Parenting
Children and Chickens go Hand in Talon

When I was pregnant with my first daughter, my husband and I nested like all parents. We renovated the house and created and painted the nursery. However, before all that, one of my first nesting urges was the procurement of four hens for our backyard.

Named Judi Dench, Hattie McDaniels, Ginger Rogers and Betty White, the jazzy hens became wonderful pets and a nostalgic reminder of my own childhood growing up on ten acres with a menagerie of animals. As a result of that childhood, I am an egg snob. Once you’ve had homegrown, it’s hard to go back to store-bought. So the chookies earned their keep, laying eggs for us in exchange for kitchen scraps and free-range of the yard.

Soon, baby girl number one arrived and from the moment she could move, she wanted to wrestle the chickens. By the time she could walk, she was helping me feed them every day.

A 'chick-nic' on the lawn. Photo: Andy Lawrence

Even now, there is something deeply calming about feeding the chooks and collecting the eggs. Beyond that, it is deeply important to me that my children have a relationship with their food and the plants and animals that produce it. The simple act of collecting the eggs creates a somatic memory of where that food comes from. Our modern lives are pathologically disconnected from our food sources, courtesy of fast food, supermarket chains and the allure of convenience. That convenience is fast becoming a necessity in order to maintain the ever-increasing busyness of our lifestyle.

Keeping chickens won’t solve that. But, it does go some way in reminding us what it means to procure our food. To slow down long enough to watch the whole process and eat with the joy of knowing exactly where that egg came from. And besides that, chickens are hilarious and their antics will bring you and your children happiness.

Well, some of their antics. It wouldn’t be fair if I only laid out the good parts. Left unprotected, your chickens will decimate your garden. I was cavalier about fencing the garden too many times to count, and therefore the chickens have had many wonderful adventures eating through my veggie patch and excavating enormous amounts of soil from my garden beds.

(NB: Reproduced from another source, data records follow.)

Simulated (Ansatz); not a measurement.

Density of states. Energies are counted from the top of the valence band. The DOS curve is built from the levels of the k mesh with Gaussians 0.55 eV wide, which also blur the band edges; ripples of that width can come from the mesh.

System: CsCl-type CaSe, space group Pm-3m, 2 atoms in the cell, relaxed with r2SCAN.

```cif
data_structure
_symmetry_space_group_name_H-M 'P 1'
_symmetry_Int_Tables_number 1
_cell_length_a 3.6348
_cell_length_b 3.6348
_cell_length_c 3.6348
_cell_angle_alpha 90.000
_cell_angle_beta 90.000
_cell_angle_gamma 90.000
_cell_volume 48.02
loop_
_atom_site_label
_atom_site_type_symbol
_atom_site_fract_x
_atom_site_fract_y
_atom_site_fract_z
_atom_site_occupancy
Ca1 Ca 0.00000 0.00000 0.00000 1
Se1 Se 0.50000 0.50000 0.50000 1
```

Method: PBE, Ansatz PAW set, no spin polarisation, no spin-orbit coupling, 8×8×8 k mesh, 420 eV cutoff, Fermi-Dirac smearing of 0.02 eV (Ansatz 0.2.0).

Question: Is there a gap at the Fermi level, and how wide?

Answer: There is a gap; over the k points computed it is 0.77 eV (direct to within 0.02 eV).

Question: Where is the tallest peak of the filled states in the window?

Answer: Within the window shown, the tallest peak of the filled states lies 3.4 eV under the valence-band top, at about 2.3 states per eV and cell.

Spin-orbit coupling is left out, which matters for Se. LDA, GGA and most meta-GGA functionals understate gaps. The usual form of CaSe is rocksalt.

Additionally, where there are chickens, there cometh rats. This is probably the worst part about keeping chooks. You can get feeders and coops that are rat-proof, but regardless the rats will still come. We manage by sealing food bins and cleaning the coop regularly, but it’s something we’ve learned to accept and live with.

Two years ago, I impulse bought a small incubator and was subsequently gifted some fertilised eggs. Excitedly, I embarked on an experiment with my kids, letting them observe the process of incubation and waiting three weeks for the eggies to hatch.

Now, whenever my youngest sees an egg she coos and says ‘ooo bubby chicky in there'. It’s heartbreakingly sweet. Funnily enough, it doesn’t seem to bother her when we crack those eggs, or they’re served to her soft boiled with toast soldiers. I like to think that being so close to the process brings a duality of feeling: a love for the animal and a sense of respect for the fact that we are consuming a product that (if fertilised) would have become another chicken.

I’m totally projecting my own embodied ideology onto my child’s innocent macinactions, but I hope my children absorb that ideology nonetheless.

Two chicks hatched after the three-week incubation period and the joy they bought my girls was palpable. Every day the requests came in hard and fast to ‘cuddle chickies'. Every. Single. Day. My eldest girl named one Bobbi Toffee and the other Jacqueline Blackeline. My second daughter, much younger at this time, said her first word: 'chickies'.

The infamous Bobbi Toffee when he was still friendly with the babies. Photo: Andy Lawrence

Unfortunately, Bobbi Toffee turned out to be a rooster. And despite his loving upbringing, he became a VERY aggressive rooster. Roosters are not permitted to be kept in Wollongong suburbia due to the noise pollution created from their crowing. So, Bobbi Toffee had a lovely 18 months of life with us before he attacked the baby and signed his own vacating notice. Not before he had the chance to sire a clutch of new chickies for the girls to cuddle!

Few things have brought as much richness to our lifestyle as the humble chooks in our backyard. They are incredible emotional regulators for both me and my children. They provide us with hours of entertainment; my eldest has become a chicken hypnotist and likes to line up prostrate chooks to stroke their tummies. And of course, they are the invaluable source of our Sunday morning poached eggs on toast.